I’ve been reading the same short chapter over and over this week.  Maybe it was an experiment.  I really felt that God would place something on my heart.  I felt He would make something in this text really stick out.  Well, it worked.  It may be controversial.  I will be obedient and share.  Who do you pray to?

From 1 Timothy Chapter 2 (NIV)

I urge, then, first of all, that requests, prayers, intercession and thanksgiving be made for everyone–
for kings and all those in authority, that we may live peaceful and quiet lives in all godliness and holiness.
This is good, and pleases God our Savior,
who wants all men to be saved and to come to a knowledge of the truth.
For there is one God and one mediator between God and men, the man Christ Jesus,
who gave himself as a ransom for all men–the testimony given in its proper time.

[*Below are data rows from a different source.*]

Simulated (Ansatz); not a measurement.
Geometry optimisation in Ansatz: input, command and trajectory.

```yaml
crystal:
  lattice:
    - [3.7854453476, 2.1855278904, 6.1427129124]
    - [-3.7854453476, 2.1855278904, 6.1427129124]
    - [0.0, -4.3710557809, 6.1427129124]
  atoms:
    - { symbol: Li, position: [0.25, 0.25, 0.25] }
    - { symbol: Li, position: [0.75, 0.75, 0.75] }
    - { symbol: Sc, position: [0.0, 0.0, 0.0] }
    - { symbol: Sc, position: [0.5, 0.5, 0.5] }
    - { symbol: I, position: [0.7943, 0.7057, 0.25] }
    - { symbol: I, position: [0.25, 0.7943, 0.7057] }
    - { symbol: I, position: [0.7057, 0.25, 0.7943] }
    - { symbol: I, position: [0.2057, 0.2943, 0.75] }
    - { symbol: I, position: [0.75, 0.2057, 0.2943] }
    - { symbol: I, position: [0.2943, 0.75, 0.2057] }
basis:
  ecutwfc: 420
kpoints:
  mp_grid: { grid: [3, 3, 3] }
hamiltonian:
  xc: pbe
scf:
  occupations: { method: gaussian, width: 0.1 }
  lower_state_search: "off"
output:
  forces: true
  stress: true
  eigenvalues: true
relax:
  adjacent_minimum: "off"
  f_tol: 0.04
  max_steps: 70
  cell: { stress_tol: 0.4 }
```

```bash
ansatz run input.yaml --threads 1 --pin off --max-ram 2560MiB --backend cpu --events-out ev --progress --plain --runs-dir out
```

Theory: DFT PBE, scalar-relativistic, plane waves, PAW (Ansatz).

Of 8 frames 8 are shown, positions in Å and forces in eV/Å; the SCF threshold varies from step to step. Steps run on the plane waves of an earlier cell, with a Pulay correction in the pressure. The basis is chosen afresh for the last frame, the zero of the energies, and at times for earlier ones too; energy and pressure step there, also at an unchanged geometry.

Obviously, Paul is discussing prayer here.  He’s writing to Timothy.  It’s actually a great model to remember.  We must pray for our leaders, for everyone, but that is not what is on my heart.

I have long been uncomfortable with some other denominations & Catholic family & friends praying to Mary or to a dead relative to “intercede” or “deliver” a prayer to God.  Jesus was and is the mediator.  We are even told in Romans 8:26 that the Holy Spirit will “intercede” or “correct” our prayers when we don’t know what to say.  So, we have Jesus as the only mediator, we have the Holy Spirit in us, yet some pray to dead humans?  I don’t get it.  We can pray directly to Jesus and the Holy Spirit will help us in our prayers.  Why not pray to The Creator?  Seems like a much better option.  Kind of like if the President actually asked you to call him on his personal cell phone anytime and he would listen.  Would you instead call an aide, or your Congressman?  Actually, that’s probably a bad example as I wouldn’t call our current President, but that’s another issue.

To me, praying to others like Mary has always felt like ignoring your bosses open door policy and instead writing an email to the secretary.  Does that make sense?  I really don’t mean to offend anyone, yet I do challenge you to think about it.  To me it feels like setting an idol up in front of you that you are more comfortable with instead of praying to God who you cannot see.  My thinking says if you ask your dead relative or Mary to help you, then you are replacing God with something else.  That is clearly idolatry to me.  If you argue semantics and try to justify praying to someone other than God/Jesus, then I think you really need to study this subject from a biblical standpoint.  I know I’m not perfect and may be missing something, but I don’t think so.  Again, I challenge you to think about this, that is all I hope to stir up. However, feel free to post a comment for discussion!


One Response

  1. I agree… not only do we have the ability to pray directly to the Father through Jesus and/or to Jesus Himself and/or to God… we are told that this is what we should do. Nowhere in Scripture does in indicate that we should pray to Saints in heaven. I have heard some say that it is similar to asking others to pray for you when you ask a Saint to intercede for you… but I disagree… it is not in Scripture.